I’ve had a couple problems using Touchin/out chops and tops in different instances of Touch on different GPU’s. The dats connect fine but both the chops and tops don’t get their clients consistently. Sometimes I restart the projects I have to delete the originals and then add new ins/outs to get them to connect again. When I do that sometimes they’ll even connect having different port numbers. One thing I haven’t tried is using 127.0.0.1 instead of localhost for the address I’ll try that next.
Also I do have quite a bit of other data coming in from Ableton which might not be helping.
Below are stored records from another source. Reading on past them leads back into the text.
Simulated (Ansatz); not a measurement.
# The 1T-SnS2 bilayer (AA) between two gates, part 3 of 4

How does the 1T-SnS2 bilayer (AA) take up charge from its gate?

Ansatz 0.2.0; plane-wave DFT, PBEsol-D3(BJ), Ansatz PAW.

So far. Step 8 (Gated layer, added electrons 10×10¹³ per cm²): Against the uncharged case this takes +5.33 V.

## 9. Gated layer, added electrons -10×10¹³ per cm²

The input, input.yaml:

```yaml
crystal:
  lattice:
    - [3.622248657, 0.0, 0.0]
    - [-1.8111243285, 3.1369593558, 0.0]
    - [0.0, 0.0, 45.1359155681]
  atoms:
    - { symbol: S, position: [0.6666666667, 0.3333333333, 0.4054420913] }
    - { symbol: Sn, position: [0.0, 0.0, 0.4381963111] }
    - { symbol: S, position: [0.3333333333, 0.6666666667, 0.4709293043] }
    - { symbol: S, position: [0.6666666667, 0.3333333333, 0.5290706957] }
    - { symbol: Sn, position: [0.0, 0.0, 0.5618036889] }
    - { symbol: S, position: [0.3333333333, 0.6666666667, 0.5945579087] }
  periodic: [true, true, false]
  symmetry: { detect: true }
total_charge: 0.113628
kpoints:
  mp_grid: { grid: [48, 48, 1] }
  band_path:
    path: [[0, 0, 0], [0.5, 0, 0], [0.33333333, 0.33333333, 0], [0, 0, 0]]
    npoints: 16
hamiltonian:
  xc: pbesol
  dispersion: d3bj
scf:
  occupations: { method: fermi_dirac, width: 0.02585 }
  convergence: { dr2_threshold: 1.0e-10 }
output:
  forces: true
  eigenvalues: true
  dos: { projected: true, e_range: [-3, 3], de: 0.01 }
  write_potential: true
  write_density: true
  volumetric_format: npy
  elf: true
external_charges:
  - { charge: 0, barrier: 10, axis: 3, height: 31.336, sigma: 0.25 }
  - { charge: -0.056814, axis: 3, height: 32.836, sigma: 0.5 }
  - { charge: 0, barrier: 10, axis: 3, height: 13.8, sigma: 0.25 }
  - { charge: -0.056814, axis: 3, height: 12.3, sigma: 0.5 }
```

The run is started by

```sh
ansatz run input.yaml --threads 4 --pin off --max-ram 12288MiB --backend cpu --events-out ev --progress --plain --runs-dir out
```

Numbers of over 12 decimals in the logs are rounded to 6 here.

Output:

One time I got the chops to connect by using Use synced ports setting. Should I be using this setting? If so will I be able to use it across three instances of Touch?
Hey,
One bug I just found was that the TouchIn/Out TOP and CHOPs didn’t work for ports under 5000. So in the file you gave me that’s why the Touch In/Out TOPs arn’t working (they are set the 3000). Could this be the issue you are running into or do you think it’s something ontop of that?
I had a feeling certain ports weren’t working. I was just trying to stay away from the ableton sync ports and lemur ports. No problem I’ll just use ports 30000 and up.
Hi Matt, I’m running two instances of Touch each on one of two Quadro 5000’s on the same machine with Windows 7. It’s working great. In the performance monitor it’s only taking about a 1 ms to cook the TouchIn Dat with a resolution of 1920 by 480. It was even working nicely at 3072 by 768.
I haven’t tried the sharedmem in/out chops yet but I did just try the TOPS. As far as cooking times go its seems the Touchin/out’s are quite a bit faster than the sharedmem’s.
touchout - .08 ms
sharedmemout - 3.1 ms
touchin - 1.2 ms
sharedmemin - 2.6 ms
Maybe there are other factors to consider? In the long run could they be more stable?
Could they be faster because that data is just being streamed and not written to memory?
I just thought that looking at the cook times doesn’t take into account the time after the first instance writes the frame and second instance starts to read it. Could that be faster with the sharedmem?
Tomorrow I’ll checkout the sharedmem CHOPs.
Edit:
I just did a test with moviein TOP playing the countdown movie and found that the touchin is 4 or 5 frames behind the sharedmem. I also did another test where I stop the movie playing with a button and found the touchin took some time to stop while the sharedmemin perceptibly stopped at the same time.
I guess a couple of ms of cook time is a small price to pay for nearly instant data transfer!
Seeing this I think I’ll switch to the sharedmem Chops also. I always thought the sharedmem shared graphics memory not cpu memory.